No bathroom ban: High Court rules service providers do not have to exclude trans women from women’s toilets
In a challenge by Good Law Project to the Equality and Human Rights Commission’s (EHRC) 'interim guidance', the High Court has ruled that service providers may lawfully allow trans people to use facilities in line with their lived gender – with significant implications for the draft Code of Practice.
Responding to the judgment today, a Trans+ Solidarity Alliance spokesperson said: “The legal situation for trans people, employers and service providers is now completely incoherent.
"What bathroom a trans person can use in a pub may now depend whether they are there as an employee or for a drink. We are pleased the court has confirmed that the Equality Act does not function as a bathroom ban, but outdated workplace regulations have failed to keep up with modern times and last year’s Supreme Court judgment has made them entirely unworkable.

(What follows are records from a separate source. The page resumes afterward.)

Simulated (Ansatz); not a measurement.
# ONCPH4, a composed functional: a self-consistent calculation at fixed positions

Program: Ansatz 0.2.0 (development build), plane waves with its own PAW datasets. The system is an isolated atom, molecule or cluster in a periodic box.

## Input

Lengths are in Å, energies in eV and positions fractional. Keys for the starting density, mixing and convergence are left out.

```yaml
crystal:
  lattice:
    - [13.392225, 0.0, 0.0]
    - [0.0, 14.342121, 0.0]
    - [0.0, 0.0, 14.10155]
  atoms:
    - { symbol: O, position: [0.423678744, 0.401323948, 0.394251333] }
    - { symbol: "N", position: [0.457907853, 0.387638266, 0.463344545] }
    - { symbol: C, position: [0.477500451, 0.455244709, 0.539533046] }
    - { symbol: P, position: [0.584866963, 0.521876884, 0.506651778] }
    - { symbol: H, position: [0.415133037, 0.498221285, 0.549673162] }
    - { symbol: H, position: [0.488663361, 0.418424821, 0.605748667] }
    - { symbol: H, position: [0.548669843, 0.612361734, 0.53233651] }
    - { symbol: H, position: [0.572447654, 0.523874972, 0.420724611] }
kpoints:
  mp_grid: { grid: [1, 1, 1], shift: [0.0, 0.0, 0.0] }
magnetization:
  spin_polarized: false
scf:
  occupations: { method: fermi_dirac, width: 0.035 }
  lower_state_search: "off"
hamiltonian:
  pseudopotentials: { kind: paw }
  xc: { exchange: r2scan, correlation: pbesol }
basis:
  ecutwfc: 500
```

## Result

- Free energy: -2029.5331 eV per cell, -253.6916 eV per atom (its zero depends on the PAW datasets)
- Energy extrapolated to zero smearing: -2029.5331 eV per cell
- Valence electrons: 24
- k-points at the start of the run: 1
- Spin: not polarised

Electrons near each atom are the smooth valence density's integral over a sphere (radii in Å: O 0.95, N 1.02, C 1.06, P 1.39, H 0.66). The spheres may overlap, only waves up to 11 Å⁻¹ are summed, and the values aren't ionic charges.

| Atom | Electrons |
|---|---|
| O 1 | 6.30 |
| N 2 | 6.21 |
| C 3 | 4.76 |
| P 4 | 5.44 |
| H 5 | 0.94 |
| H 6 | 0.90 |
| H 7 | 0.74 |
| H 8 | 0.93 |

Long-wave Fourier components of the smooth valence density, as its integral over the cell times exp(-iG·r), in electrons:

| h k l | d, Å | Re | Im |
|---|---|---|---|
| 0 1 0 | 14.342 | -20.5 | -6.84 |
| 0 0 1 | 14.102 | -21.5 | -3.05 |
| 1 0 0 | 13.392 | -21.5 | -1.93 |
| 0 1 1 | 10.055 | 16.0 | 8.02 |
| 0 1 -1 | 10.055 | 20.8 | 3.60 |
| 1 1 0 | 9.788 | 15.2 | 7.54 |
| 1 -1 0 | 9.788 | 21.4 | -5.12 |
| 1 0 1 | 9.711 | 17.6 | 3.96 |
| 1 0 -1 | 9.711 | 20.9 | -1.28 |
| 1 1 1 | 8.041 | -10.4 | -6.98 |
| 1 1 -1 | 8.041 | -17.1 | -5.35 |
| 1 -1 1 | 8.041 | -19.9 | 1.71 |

“This risks outing trans people at work, who may have been using gendered facilities without issue for years - and it is unclear how trans people without access to gender neutral facilities will be able to do their jobs. This is a worker's rights crisis for the trans community, and one which will cause issues for employers across the country.
“The High Court has clarified that trans people should not be forced to use facilities in line with their birth sex, but it is hard to see how treating us as a 'third sex' at work aligns with the privacy protections in the Gender Recognition Act or the Human Rights Act. We must be allowed to transition and move on with our lives with privacy, not be outed every day at work.”
Since the decision of the Supreme Court in April last year, many politicians and organisations have claimed that the law now requires trans people to be excluded from gendered spaces and services. They have claimed that if, for example, a trans woman is allowed to use the women’s toilet, then cis men must be allowed also.
This is also understood to be the interpretation of the law that has been adopted by the EHRC in its draft Code of Practice – now awaiting approval or rejection by the Minister for Women and Equalities, Bridget Phillipson MP.
This is a very distressing judgment for me as a lawyer, as it will be for the trans community.
The High Court has now said that this interpretation of the law is wrong. Service providers may lawfully allow trans women to use women’s facilities without being forced to open them to cis men. And such facilities may simply be labelled for ‘men’ and ‘women’. The Court has also made clear that it will likely be discriminatory to force trans people to use facilities based on their sex recorded at birth. In short, the law does not require a bathroom ban.
This means that the draft Code of Practice is wrong about the law, and will need to be rejected by the Minister for Women and Equalities.
Good Law Project’s legal submissions were, save for the above, rejected by the High Court. It will appeal to the Court of Appeal or - if permission is refused - to the European Court of Human Rights.
Jo Maugham, director and founder of Good Law Project, said: “This is a very distressing judgment for me as a lawyer, as it will be for the trans community. Aspects of it - that wave away as ‘workplace gossip’ evidence of what it means to be outed in an increasingly transphobic and violent society - are deeply troubling. They remind me of how the pain of women was once dismissed as hysteria. I urge the judiciary to listen harder to what trans people say about what their lives have become.”
Jess O’Thomson, trans rights lead at Good Law Project, said: “We are deeply concerned about many aspects of the High Court’s decision. But the judgment also makes it absolutely clear – the law has been dangerously misrepresented. Contrary to what has been widely claimed by politicians and the media, it can be entirely lawful for service providers to let trans women use the women’s toilets. The Minister must now reject the draft Code – which is wrong about the law.”